It’s just a very, very bad match-up for Smith, as he’s facing one of the most relentless punchers in the 130lb division on Saturday night, and it does not look good for him. If you saw how the light hitting Lee Selby was able to trounce Smith in 2011 in stopping him in the 11th round, you know that Smith is going to be really up against it when he gets inside the ring with Sosa. Let’s be honest here.

Selby would be in a world of hurt if he were the one fighting Sosa instead of instead of Smith. Of course, Selby isn’t fighting at super featherweight, which is a good thing for him, because he would need to compete with the likes of Sosa, Francisco Vargas, Orlando Salido, Jose Pedraza, and Vasyl Lomachenko.

There are no easy marks for Selby like there was when he captured the IBF featherweight title in beating Evegeny Gradovich. Smith is going to be worse off than Selby though, because his entire game is built around slugging. If you were to create an opponent that was perfect for Sosa to bounce around the ring like a basketball, it would be Stephen Smith. I don’t care what kind of game plan Smith and his trainer Joe Gallagher have for this fight.

You can’t change what your basic instincts are. Smith is a slugger and will always be a slugger. Even if he tries to run from Sosa, he’s not going to be able to do it. Sosa is perfect at cutting off the ring against runners. Look what he did to Javier Fortuna in his last June in stopping him in the 11th.
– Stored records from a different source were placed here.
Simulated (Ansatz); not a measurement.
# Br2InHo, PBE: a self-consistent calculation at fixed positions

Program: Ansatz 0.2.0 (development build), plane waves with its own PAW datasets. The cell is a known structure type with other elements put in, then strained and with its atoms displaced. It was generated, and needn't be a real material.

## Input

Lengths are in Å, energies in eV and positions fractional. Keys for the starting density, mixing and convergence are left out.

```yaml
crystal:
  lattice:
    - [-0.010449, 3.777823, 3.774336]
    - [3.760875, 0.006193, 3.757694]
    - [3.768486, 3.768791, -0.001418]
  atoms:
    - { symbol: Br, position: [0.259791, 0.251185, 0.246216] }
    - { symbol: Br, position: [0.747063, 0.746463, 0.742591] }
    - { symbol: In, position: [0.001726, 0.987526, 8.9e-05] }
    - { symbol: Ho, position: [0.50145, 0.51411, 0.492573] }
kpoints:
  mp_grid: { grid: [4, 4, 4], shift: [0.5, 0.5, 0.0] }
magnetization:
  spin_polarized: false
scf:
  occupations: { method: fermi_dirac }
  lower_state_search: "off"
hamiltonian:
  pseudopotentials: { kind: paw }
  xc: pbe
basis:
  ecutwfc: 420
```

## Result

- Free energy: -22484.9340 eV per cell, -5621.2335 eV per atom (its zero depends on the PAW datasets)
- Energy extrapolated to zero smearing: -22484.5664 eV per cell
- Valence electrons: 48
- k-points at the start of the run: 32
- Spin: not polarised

“First time round, things were maybe a bit new,” Smith said to skysports.com. “I know more about what I’m going into this time and they are both very different styles, both been different preparations. But I do believe this style will suit me more and will play into my hands. If I land, I’ll hurt him, and I’m very confident of that. I just know I’ve got to go out there and box, use me brain, use me skills.”

I don’t know what Smith can learn from his loss to Jose Pedraza in his last April. It seemed to me that Smith couldn’t handle the hard jabs from Pedraza. Smith fell to pieces after getting dropped in the 9th round by Pedraza. There’s nothing you can really learn from that fight other than Smith being exposed by a boxer/puncher.

In Smith’s last fight, he defeated a soft job in Daniel Eduardo Brizuela last May by a 7th round knockout. It wasn’t big news that Smith was able to destroy a limited fighter like Brizuela, because he didn’t have the boxing talent or the pedigree to compete with him. Now if Smith had taken on and beaten a talented fighter like Orlando Salido or Lomachenko, then you could say that Smith learned something from his loss to Pedraza.

I think this is the wrong type of opponent for Smith to succeed against. He would have stood a better chance if he were facing Fortuna, because that was a flawed guy that was always going to have problems when he faced a good puncher. The problem that Smith has is he’s facing the perfect slugger in Sosa, and he doesn’t have the foot speed, boxing skills or the youth to beat him.

Worst of all, Smith isn’t fighting at home in the UK, so there’s little chance of a controversial decision. Yeah, Smith’s promoter Eddie Hearn of Matchroom Sport is running the promotion on Saturday, but that doesn’t mean anything. Smith is going to need to go out there and show that he can beat Sosa by slugging it out, because he’s not going to last long if he tries to run. He’ll just get tired, and get caught by Sosa.

What Gilfoid doesn’t understand is why in the heck is Smith getting another world title shot so quickly after his loss to Pedraza. That seems a tad bit unfair my opinion. Isn’t there other contenders that are more deserving of a title shot than Smith? What happened to going to the back of the line after you get whipped? If this were the Super Bowl in the NFL, Smith would be going straight back into the game after beating a 1-15 team. That just seems very, very weird to me, because I do not see how Smith has earned a second title shot. Do you? Yeah, it’s nice that Smith supposedly learned his lesson from his loss to Pedraza, but it sure would be nice to see him proving that he learned a lesson by him first beating a talented contender in order to earn a second title shot. I’m just saying. Is it too much to ask Smith to prove himself by fighting and beating the likes of #1 WBA Nicholas Walters, Orlando Salido, Rocky Martinez or Takashi Uchiyama?